In Focus    |    10.2021

Disappearing bees? 5G Bee-o-meter to the rescue

5G is the immediate future of telecoms and will transform a wide range of industries. But it might also provide part of a solution for one of the world’s most mysterious and vexing problems: the disappearance of bees.

Bees are the underappreciated driver in modern agriculture. Food and other agricultural products – which need pollination for reproduction – depend on more than 20,000 species of bees, and these bees need to thrive in wild colonies and domestic beehives. However, bee population decline has been well documented in recent years, leading to major concerns among policymakers and industry players alike. However, the exact cause of this global phenomenon is still hotly debated, with monoculture practices, climate change, pesticide use and parasites – or some complex interaction of multiple factors – all being mooted as possible culprits.

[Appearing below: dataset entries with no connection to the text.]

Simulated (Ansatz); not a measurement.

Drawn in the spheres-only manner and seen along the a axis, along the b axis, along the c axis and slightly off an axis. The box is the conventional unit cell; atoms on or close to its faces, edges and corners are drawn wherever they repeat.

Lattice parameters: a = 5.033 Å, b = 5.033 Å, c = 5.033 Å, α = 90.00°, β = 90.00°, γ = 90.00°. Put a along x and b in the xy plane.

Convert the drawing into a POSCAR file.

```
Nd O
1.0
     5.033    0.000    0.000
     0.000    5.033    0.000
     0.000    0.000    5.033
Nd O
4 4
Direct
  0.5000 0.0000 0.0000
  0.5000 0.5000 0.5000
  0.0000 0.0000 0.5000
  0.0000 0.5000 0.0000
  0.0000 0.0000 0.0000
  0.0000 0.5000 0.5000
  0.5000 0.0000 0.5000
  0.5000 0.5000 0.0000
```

As every colony becomes more important, the ability to monitor beehives and apply serious computing power (including artificial intelligence (AI)) can make it possible for beekeepers to see small problems before they become big ones, drive more insightful research and detect long-term trends.

3 Austria (Drei Austria), anticipating the deployment of 5G across the European nations, has become a vital part of a technological effort to get into beehives and connect real-time data to AI platforms that can inform beekeepers about what is happening in their hive as it occurs.

The data are transmitted via 5G tech to a powerful AI platform.

The 5G Bee-o-meter to the rescue!

Installing the 5G-enabled Bee-o-meter begins with extending the beehive entrance, so that as the bees enter and exit the hive, they are forced to pass by an optical sensor. This monitors and records their movements on video, and these data are transmitted via 5G tech to a powerful AI platform. Affixing a powerful computer to an outdoor hive would be impractical and would still need to send results to the Internet to be useful. 5G makes it possible to quickly get masses of data to where it can be collated, assessed and then communicated to the beekeepers.

According to Thomas Schweeger, an Austrian beekeeper in the pilot programme, “5G Bee-o-meter gives me round-the-clock real-time access to the data about the beehive. Without that, I would watch the bees only once a week. But now I can watch from the office and can get alerts.”

Experienced and newly inducted apiculturists alike can benefit. For example, novice beekeepers can find it challenging to detect ‘swarming’ and to plan for it accordingly. Swarming is the phenomenon of a hive splitting into two or more colonies as it grows, allowing for more colonies to be founded. The loss of adults can result in lower honey yields and pollination capabilities. In uncontrolled cases, it can mean the loss of a whole colony as multiple waves of swarming deplete the entire population. Alerts about bee movements and hive conditions can give beekeepers a chance to act to mitigate losses.

3 Austria ... can inform beekeepers about what is happening in their hive as it occurs.

Team effort

The Bee-o-meter embraces multiple tech solutions. Matthias Baldermann, Chief Technology Officer for 3 Austria, explains that “the 5G Bee-o-meter is a good showcase, demonstrating what you could do combining real-time video, AI and 5G capabilities. 3 Austria contributed the network planning and connectivity expertise. ZTE [Corporation] provided 5G core and radio technologies and 5G CPE. And IoT40 [Systems], our partner, implemented very quickly the beehive hardware and AI training for the 5G Bee-o-meter prototype.”

As the pilot programme provides more data, additional uses are being planned. For example, video detection of the small hive beetle, a deadly pest, is being built into the next generation system. More uses are being anticipated even as plans move forward to reduce hardware costs and eventually install over 1,000 Bee-o-meters across Austria.

Albert Schittenhelm, President of the Regional Association for Beekeeping in Vienna, anticipates a range of useful data sets becoming available to detect threats to bee health.

“We beekeepers, of course, hope that [the 5G Bee-o-meter] collaboration of the three companies, ZTE, Austria, and IoT40, will bring results for us. We would hope to get some backing and inputs on bee sickness, robbery, poisoning and so on, which will help us to better manage our bee-keeping challenges in the future.”